Concepts in fmu-ensemble

There are some concepts in fmu-ensemble that one needs to understand at some point

Realization

A realization is a single model run. It usually includes one Eclipse run, but that is not a requirement. As long as you have a done some computational job that has left some (supported) files on the filesystem, it can be possible to load results from the realization using fmu-ensemble.

ScratchRealization

The class ScratchRealization is a Python object that can load realization results (and input) from the filesystem from a single realization, typically located on /scratch. You can ask the object to load and thereby internalize data, with the load_*() functions. The internalization is an important concept. All data that you internalize will be stored in the object, it can be easily reaccessed, statistics can be computed. The object is tied to the filesystem, and will become unstable if files are deleted from disk. If you need some persistence of the object, it must be converted to a VirtualRealization (see below)

Additionally, you may find get_*() functions that can access certain datatypes. Common for these is that they will not modify the object, it is a read-once operation. This is particularly relevant for Eclipse summary data, where you at different times may ask for different subsets and at different sampling frequencies, but do not want to internalize all the data into the object.

VirtualRealization

A VirtualRealization is typically a ScratchRealization where you have removed the tie to the location on the original filesystem. The VirtualRealization object only knows of the data that was internalized while being a ScratchRealization, and the main access function is get_df(). When a realization is a ScratchRealization, you can always ask for any time-resolution for Eclipse data, or any other CSV file that the scratch directory contains. A VirtualRealization will have to interpolate if you ask for daily summary data, in case you only internalized yearly or monthly before making a VirtualRealization.

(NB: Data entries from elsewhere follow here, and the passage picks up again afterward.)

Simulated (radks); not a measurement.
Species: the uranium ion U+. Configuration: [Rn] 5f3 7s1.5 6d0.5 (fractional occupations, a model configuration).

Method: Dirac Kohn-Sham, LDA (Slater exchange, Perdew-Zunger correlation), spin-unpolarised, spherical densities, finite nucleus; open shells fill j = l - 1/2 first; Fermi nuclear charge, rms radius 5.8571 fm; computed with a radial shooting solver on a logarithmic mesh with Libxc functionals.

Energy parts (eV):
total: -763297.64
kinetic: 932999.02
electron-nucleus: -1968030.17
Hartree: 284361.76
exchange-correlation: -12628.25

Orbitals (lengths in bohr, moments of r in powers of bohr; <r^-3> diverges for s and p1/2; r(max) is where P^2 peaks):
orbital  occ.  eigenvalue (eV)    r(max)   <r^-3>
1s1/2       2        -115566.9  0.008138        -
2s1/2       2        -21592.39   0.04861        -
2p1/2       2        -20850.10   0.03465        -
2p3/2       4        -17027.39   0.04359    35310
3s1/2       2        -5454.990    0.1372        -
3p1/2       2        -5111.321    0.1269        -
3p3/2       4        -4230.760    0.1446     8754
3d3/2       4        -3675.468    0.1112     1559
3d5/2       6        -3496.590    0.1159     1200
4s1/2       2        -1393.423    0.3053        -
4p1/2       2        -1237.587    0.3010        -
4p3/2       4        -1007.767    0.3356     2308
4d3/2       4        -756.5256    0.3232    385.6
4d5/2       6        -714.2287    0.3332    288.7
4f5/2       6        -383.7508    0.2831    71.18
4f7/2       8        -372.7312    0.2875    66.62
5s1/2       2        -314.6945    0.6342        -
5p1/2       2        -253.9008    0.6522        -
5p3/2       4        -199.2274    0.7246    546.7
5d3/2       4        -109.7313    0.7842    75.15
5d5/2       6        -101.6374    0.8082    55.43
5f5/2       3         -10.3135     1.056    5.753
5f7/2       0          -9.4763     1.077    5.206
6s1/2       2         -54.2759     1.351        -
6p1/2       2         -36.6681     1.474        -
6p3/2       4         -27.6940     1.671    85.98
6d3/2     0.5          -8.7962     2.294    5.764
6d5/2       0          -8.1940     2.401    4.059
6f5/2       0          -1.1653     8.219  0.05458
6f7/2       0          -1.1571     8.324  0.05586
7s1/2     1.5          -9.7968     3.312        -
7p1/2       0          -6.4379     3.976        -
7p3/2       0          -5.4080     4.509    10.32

Another typical source for a virtual realization is a calculated realization, either as a point-wise statistical aggregate of a collection of realizations (ensemble), or maybe from a linear combination of realizations (then coming from the object RealizationCombination. The reason for naming this a VirtualRealization is due to the possibility to handle computed realizations fully analogous to ScratchRealizations.

Virtual realizations have features to write their internal data to disk, the to_disk() feature. This can be used to store stripped down versions of realizations, or to be able to store computed realizations. You may both write to disk into a file structure that would resemble the original realization (and you can edit the files if you are bold enough). The virtual realization can later be instantiated from the dumped disk structure by load_disk(). Another variant for storage is to use to_json() which will dump all data in as a json datatype, for which there probably exists use cases.

RealizationCombination

The object RealizationCombination is an object that the user will not observe directly, but it will work under the hood every time arithmetic operations on realizations are done.

Ensemble

An ensemble is a collection of realizations, where the realizations share some common features making it relevant to do statistical aggregations over them. This does not necessarily exclude random collections of realizations, but if the realizations do not share anything, they can always be collected in simple Python lists as well.

A requirement is that each member of the ensembled are referred to by an integer, and will always be present in the column REAL in aggregated dataframes.

ScratchEnsemble

A ScratchEnsemble is an ensemble that is initialized from a directory of realization-runs on the file system, typically on /scratch. This object can do a full initialization of all ScratchRealization in a specific directory, and collect them into a ensemble object. The ScratchEnsemble object itself is very light, it is more or less only a list of ScratchRealization objects, and support functions for running operations on all of them. Whenever you ask for an aggregated dataset, data aggregation over all realizations is performed on the fly.

VirtualEnsemble

Analogous to the relationship between ScratchRealization and VirtualRealization, a VirtualEnsemble is an ensemble with no strings attached to the original filesystem. All data from its underlying realizations is aggregated and full dataframes are stored. The object is able to construct new VirtualRealization objects from its data, both by picking by index, or from statistical aggregations.

You can ask a VirtualEnsemble for get_smry() in which it will try its best to locate internalized Eclipse summary data, and then interpolate the data to your chosen time index. This is opposed to a ScratchEnsemble which in that case would go back to the original binary files and give the correct answer.

Since all data is aggregated, VirtualEnsembles may work faster than ScratchEnsemble. The recommended procedure would then be to initialize a ScratchEnsemble, internalize all data you need using load_*(), and then make a VirtualEnsemble object using .to_virtual(). Also, if you want to add additional ensemble data, aggregated by your own ad-hoc code, you can only do that on VirtualEnsemble, which has an .append() function. It is also possible to replace existing aggregated data in a VirtualEnsemble, for example making new summary vectors that are combinations of other data.

EnsembleCombination

Whenever you try do add or substract ensembles, the objects you get in return are of type EnsembleCombination. These objects act as ensembles, but its data is always a combination of the data in two or more ensembles (or a single ensemble scaled by a scalar).

Calculating a combination of ensembles can be computationally expensive, depending on the amount of data requested and included. The actual combination of numbers is not done until you actually ask for it. That means that initialization of EnsembleCombination is fast, but when you ask for its data, it might take time. If you want all data to be evaluated in one go, you ask the object for a VirtualEnsemble using the function .to_virtual(), which means that all internalized data is evaluated and returned to you for further access and/or storage.

The implementation of the linear algebra over ensembles and realizations is accomplished using a Binary Expression Tree, with ScratchEnsemble or VirtualEnsemble at the leaf nodes.